MAKES NO SENSE AT ALL. On the first Friday of the offseason, bleak Minneapolis post-punk makes as much sense as anything else.
WHO CAN TURN THE WORLD ON WITH A SMILE? Cam Newton, whose smile and mutant 6'5", 250 pound assassin-panther frame and catapult of an arm should be more than enough to convince NFL scouts that he is not Jamarcus Russell with a better diet and without a Lean habit. Newton announced that he will begin his professional career and enter the NFL draft, stunning bystanders who assmed he had long since become a professional at Auburn. As thrilled as Auburn fans are to have won a national title with an athletic, brilliantly agile quarterback of astonishing size and power, some part of them looks wistfully backwards toward the past and whispers: "Oh, where have you gone Daniel Cobb?"
BULLSHIT ODDS ARE BULLSHIT. We don't trust any list of odds that doesn't include a flyer on Texas State for national championship odds. Not only is Dennis Franchione there holding the rope for everyone now, but new QB Paul Blake is really underrated and never seem to click with former coach Ed Gennero's pro-style attack.
WILL HILL'S KIDS NEED FEEDING SO AU REVOIR SIR. We knew Will Hill had "kids," but we didn't know it was like "three of them." Will Hill is off to the draft and not taking classes, so now we can begin compiling the "Will Hill's Epic Twitter Feed Greatest Hits" post we have been waiting on for over a year.
HOW WILL THEY CONGEAL? OH PROBABLY LIKE THE FINE ELEMENTS OF A FATTY AND DELICIOUS TERRINE. The parts of the Gator offense for new offensive coordinator and noted gourmand Charlie Weis are disparate parts bearing some similarity to other things he's worked with: that's the summary of this piece in short, with John Brantley being mentioned as a rebuilding project along the lines of his previous work with Matt Cassel. If Weis can somehow rebuild the shattered remnants of John Brantley's soul into something resembling a productive quarterback, he really would then become some kind of rehab genius, because the reason Brantley is taking so long to decide if he's going to transfer or not is because we're all still looking for this piece the instructions say we need to finish reassembling his shattered person.

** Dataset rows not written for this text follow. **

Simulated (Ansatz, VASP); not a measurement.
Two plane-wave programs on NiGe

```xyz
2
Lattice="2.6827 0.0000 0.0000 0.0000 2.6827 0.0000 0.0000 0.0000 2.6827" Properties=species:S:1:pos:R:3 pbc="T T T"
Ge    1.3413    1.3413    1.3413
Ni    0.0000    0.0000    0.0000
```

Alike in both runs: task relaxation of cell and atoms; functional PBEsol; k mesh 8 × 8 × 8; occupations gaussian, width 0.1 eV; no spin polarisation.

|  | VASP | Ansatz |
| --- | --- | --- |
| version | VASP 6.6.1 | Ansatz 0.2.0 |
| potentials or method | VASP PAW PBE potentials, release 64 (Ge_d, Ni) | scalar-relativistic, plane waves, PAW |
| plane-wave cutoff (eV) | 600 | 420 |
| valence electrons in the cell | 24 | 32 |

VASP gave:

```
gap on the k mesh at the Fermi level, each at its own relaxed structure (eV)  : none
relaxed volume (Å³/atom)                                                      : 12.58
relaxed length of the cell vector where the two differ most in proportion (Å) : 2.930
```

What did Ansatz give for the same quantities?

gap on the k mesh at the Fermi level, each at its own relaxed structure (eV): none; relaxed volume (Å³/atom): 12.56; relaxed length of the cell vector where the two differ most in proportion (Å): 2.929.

THE ELECTRICITY OF PAUL PASQUALONI FEEL IT!!! UConn goes young for their replacement for Randy Edsall. (UConn's hiring committee is run exclusively by old Yankee vampires, so this qualifies as young.)
HE SEEMS HAPPY OVER THIS. San Diego State alum and former NFL lineman Kyle Turley texted "Fuck you" to Brady Hoke after he left SDSU for Michigan. He also didn't understand why someone would leave SDSU for Michigan. These two short sentences contain a lot you need to know about Kyle Turley, who is now attempting a music career in Nashville.